A little over half of my three-plus acres of lawn was mowed. After the fits and starts, the agonizing string of breakdowns and repairs that had described my first year with this mower, I have spent this spring rejoicing in its flawless performance. Turn the key and away we go—first time, every time.
Thank you, God.
Before heading into the next section of lawn, I used the mower to quickly blow the detritus of the last storm off the paved portion of the drive. And just then it made a sound not unlike a Buick sedan passing through the propellers of a B-17 Flying Fortress. At first I thought the blades were just chewing up a fallen tree branch, but soon realized something more dire was taking place. I switched off the blades and killed the engine, but grating sounds continued.

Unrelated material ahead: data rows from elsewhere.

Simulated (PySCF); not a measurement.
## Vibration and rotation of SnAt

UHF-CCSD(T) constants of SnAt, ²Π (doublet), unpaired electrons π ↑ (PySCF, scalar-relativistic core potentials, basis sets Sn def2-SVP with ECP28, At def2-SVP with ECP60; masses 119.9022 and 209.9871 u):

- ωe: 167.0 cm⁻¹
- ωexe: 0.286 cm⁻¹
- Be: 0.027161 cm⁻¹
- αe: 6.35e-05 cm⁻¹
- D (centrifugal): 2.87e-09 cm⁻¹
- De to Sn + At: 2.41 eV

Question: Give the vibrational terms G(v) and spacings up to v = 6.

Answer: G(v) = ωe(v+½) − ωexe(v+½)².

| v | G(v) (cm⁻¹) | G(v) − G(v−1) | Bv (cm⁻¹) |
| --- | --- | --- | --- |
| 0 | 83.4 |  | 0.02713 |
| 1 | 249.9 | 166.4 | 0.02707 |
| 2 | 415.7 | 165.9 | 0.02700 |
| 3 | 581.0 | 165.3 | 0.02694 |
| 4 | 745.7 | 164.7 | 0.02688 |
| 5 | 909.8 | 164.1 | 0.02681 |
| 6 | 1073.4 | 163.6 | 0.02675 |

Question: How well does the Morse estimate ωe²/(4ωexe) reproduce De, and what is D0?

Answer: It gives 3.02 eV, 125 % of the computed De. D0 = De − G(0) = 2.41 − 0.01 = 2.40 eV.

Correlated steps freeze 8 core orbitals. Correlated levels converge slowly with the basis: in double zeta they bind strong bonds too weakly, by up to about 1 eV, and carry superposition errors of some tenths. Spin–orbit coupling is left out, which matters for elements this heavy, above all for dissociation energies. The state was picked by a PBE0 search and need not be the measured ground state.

Alighting the beast, I saw hot oil gushing from beneath the engine, spreading a nasty pool across the drive. At the sight, visions of a major expense passed before my eyes: thrown rod, blown gasket, et al.
Forgetting its perfect performance of the last two months and seeing in its place only dollar signs and panoramas of overgrown grass, I cried out, "What now?"
The echoes of my thanksgiving to God were still ringing in my brain when the unpleasant disruption had occurred. And if gratitude is due Him for His influence on the mower's improved performance of late, then it follows that His hand was, as well, in its cataclysmic breakdown.
For that the praise does not come so easily.
° ° °
The believer never knows what the Lord—not fate, not karma, not happenstance or accident, but the Lord—will throw at him. The events of our tomorrow are not written down in any language we can read, but only in the language of heaven. Neither is the logic of our tomorrow of this earth; it has been formulated by Minds far superior to our own.
Come now, you who say, "Today or tomorrow we will go to such and such a city, and spend a year there and engage in business and make a profit." Yet you do not know what your life will be like tomorrow. You are just a vapor that appears for a little while and then vanishes away. Instead, you ought to say, "If the Lord wills, we will live and also do this or that."
We cannot know what tomorrow will bring. Neither can we judge whether what does occur is good or bad. It certainly can be inconvenient; it was unequivocally inconvenient to spend several days under my mower repairing it, than spending one hour sitting atop it to finish mowing the lawn. But just as I didn't know that the breakdown would occur, I cannot say that the breakdown was a bad thing.
And since I am not equipped to answer that, how dare I complain to God about it when He may ultimately be due my praise and gratitude?
Then his brothers also came and fell down before him and said, "Behold, we are your servants." But Joseph said to them, "Do not be afraid, for am I in God's place? As for you, you meant evil against me, but God meant it for good in order to bring about this present result, to preserve many people alive."
Who knows God's reason for the ill-timed behavior of my mower. It would be a waste of time to guess. A better response would be to develop the habit of thanking Him for everything. For surely He is its author.
And just as surely He means it for good.